Tillo sees similar trends in Indeed’s Job Hopping and Trends Survey from early 2025, where the top motivators for younger workers after pay were enjoyment of their job and job security. 

A particular element that separates younger worker from older generations is that they leans toward more time in the office rather than remote work, according to both Coffin and Tillo. 

“Our research shows that younger workers actually prefer more in-person days than other age groups,” says Coffin. “That likely reflects that need for learning, mentorship, structure, social connection — all those kinds of things that young workers benefit from being in an in-person environment.” 

“Eighty-two per cent of Gen Z respondents feel that it’s a positive impact on their experience to have some time in the office,” says Tillo, referring to Indeed’s survey. “They really appreciate having a mentor and having someone to build rapport in the company to help them, sharpen their skills and understand the market better, and build that sense of belonging.” 

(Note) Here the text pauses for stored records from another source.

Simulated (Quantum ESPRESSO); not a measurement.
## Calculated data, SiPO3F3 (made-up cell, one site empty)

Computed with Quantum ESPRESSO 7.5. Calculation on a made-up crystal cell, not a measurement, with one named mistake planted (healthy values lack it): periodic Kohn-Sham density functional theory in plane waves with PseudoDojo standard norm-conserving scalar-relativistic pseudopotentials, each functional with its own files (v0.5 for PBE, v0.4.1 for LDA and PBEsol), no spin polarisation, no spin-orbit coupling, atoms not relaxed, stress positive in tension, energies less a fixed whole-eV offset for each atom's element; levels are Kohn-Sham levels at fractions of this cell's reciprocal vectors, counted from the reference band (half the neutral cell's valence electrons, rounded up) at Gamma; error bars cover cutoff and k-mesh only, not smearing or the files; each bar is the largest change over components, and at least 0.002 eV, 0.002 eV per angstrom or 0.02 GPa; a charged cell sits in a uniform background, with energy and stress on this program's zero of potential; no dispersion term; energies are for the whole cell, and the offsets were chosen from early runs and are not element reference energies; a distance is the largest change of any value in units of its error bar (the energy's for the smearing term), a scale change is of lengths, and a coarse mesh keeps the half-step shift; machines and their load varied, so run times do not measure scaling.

Identifying levers to support early-career employees 

Coffin also points out that HR has more information than it often uses about what might convince workers who aren’t as tethered to put down stakes. “Employers now have access to far better data,” she says. “It can give them really clear insights into the levers that can help support early career employees and improve that retention within their organizations — what that looks like will vary from organization to organization, but organizations collect tons of data, so if they take a strategic look at why folks are leaving, it might give them insight to where they can improve at an organizational level.” 

While younger workers have always been more mobile and frequently move between organizations, recognizing their motivation and incorporating that knowledge into organizational strategy might be enough to entice young employees to stay and fuel the organization’s success as their career develops, according to Coffin. 

“Turnover is expensive, so improving any kind of retention strategies is something that organizations should absolutely invest in,” she says. “It’s worth investing in — you can't totally eliminate it, but you can stabilize it.”